Independent Nationalist

Independent Nationalist (Irish: Náisiúnach Neamhspleách) is a political title frequently used by Irish nationalists when contesting elections to the House of Commons of the United Kingdom Great Britain and Ireland not as members of the Irish Parliamentary Party, in the late nineteenth and early twentieth centuries.

In the main, but certainly not always, such Independent Nationalist candidates were either the Healyite Nationalists, supporters of Timothy Michael Healy, or the O'Brienite Nationalists, supporters of William O'Brien.

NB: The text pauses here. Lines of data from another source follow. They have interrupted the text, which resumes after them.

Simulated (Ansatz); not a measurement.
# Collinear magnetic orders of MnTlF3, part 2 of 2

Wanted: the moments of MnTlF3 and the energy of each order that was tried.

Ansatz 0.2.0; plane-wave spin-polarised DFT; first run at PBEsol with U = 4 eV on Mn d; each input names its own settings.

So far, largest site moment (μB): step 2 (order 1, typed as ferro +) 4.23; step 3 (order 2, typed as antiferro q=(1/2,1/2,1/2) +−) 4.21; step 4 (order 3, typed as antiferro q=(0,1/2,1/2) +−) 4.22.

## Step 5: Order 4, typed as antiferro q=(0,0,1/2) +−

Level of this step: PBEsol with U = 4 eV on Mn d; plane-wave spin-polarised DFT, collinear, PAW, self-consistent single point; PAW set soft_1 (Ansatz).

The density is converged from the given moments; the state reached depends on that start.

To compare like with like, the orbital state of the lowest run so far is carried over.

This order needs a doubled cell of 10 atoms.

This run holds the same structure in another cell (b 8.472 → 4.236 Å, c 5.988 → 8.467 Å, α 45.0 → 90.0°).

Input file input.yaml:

Some others were elected as Independent Nationalists outside of the above groupings, such as Timothy Harrington (1900 and 1906), Joseph Nolan (1900), D. D. Sheehan (1906), and Laurence Ginnell (in both the January and December 1910 elections).

William Redmond and James Cosgrave were elected to Dáil Éireann as Independent Nationalists in 1923, before going on to form the National League Party.

Later in the twentieth century, Michael O'Neill was elected to the House of Commons as an Independent Nationalist in 1951. John Hume, Paddy O'Hanlon, and Ivan Cooper were elected to the Northern Ireland House of Commons as Independent Nationalists in 1969; they formed the Social Democratic and Labour Party in the following year.